Interim payment means interim payment, you might say. A final account should produce the exact total figure payable and identify any balancing payment needed. And money paid under a mistake of fact, or law, can be recovered, subject to certain defences. But what if a developer makes a payment to a builder, knowing that it may be more than they owe, but choosing not to ascertain the correct amount. Can any overpayment be recovered?

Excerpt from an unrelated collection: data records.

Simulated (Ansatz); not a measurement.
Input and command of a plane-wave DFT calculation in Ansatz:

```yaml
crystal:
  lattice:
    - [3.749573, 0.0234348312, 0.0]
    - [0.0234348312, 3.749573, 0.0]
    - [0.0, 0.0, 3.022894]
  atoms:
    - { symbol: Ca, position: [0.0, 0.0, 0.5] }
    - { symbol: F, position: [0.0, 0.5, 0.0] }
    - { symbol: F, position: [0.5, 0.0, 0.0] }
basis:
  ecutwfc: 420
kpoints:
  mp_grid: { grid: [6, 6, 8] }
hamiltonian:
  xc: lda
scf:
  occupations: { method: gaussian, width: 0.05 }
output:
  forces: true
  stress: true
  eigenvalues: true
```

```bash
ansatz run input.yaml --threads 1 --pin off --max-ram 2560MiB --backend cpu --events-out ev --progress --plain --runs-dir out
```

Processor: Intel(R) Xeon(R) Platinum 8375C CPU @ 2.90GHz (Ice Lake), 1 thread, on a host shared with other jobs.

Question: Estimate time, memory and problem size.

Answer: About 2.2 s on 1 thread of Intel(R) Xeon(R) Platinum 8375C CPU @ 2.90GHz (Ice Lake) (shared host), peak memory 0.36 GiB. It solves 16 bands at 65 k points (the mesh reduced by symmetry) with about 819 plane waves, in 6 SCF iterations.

A developer and builder carried out a number of developments under an oral “Framework Agreement”. The builder was to receive its “build costs” (although these were never identified) and, on completion, there was to be a sharing of the profits. A costs budget was agreed for each site and, as works proceeded, the builder requested interim payments, which were round sums unsupported by any details or evidence of costs incurred. The developer made the payments because they were within budget and appeared reasonable and he trusted the builder. On completion of each project the parties agreed what sum was due to the builder in respect of the “build costs” and profit share but the developer did not require, and the builder did not provide, any schedule of the “build costs”. They proceeded on the basis that these were the same as the budget costs and the developer was content with this arrangement. After the parties’ collaboration came to an end, however, the developer claimed repayment of sums overpaid.
The claim failed. The Court of Appeal noted the important principle that, where someone voluntarily makes a payment, knowing that it may be more than they owe, but choosing not to ascertain the correct amount due, they cannot ordinarily recover that overpayment, unless, for instance, there has been fraud or misrepresentation.